Original Liner Notes

Mid-December 1987: Uriah Heep flew into the sub-zero temperature of snow-covered Moscow and prepared to become the first Western rock band to play in this vast country, simultaneously marking a unique episode in the band's 18 year history and opening a whole new chapter in the History Of Rock.

The tremendous significance, particularly in the Soviet Union, of this event is reflected in Uriah Heep's relentless schedule of press conferences, television appearances (to audiences of 200 million!), radio and press interviews - blanket coverage from the Soviet media, as well as daily international phone interviews.

For ten consecutive nights, Uriah Heep played sell-out shows at Moscow's Olimpiskij Stadium, thrilling and delighting delirious audiences of Muscovites lucky enough to have obtained their six-ruble tickets. For the massive audiences, totalling 180,000, Uriah Heep took to the stage as heroes; they left as messiahs.

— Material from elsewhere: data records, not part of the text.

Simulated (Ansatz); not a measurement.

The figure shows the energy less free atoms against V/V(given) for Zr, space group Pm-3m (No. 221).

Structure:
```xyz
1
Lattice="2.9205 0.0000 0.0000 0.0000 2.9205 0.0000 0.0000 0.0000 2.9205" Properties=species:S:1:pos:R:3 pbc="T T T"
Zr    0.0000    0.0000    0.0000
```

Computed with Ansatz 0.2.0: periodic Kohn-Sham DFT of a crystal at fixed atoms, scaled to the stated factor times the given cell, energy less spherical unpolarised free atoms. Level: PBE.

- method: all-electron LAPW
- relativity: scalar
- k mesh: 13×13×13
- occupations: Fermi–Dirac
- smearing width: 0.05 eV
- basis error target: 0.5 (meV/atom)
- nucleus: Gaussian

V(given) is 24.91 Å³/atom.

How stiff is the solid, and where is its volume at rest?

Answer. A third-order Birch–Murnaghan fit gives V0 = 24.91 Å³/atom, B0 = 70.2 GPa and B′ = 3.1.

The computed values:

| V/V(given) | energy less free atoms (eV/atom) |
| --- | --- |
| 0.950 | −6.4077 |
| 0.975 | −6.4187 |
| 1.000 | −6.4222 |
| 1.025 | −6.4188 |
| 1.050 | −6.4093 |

The band have many shared memories - being mobbed wherever they went by frenzied crowds in scenes reminiscent of Beatlemania; hands bruised and sore from being squeezed and shaken hundreds of times each day; nightly car rides for the several hundred yards from dressing rooms to stage. The list is endless, but mostly it comprises images of the unforgettable fans.

The footprints that Uriah Heep made in Moscow's snow-covered streets may have by now melted away, but far deeper impressions that they made on the country and its people, in bringing Western rock music to the Soviet Union, are much more permanent.

In terms of live Western rock music being taken to its many Soviet fans, this album records and represents the laying of the foundation stone on which others can now build.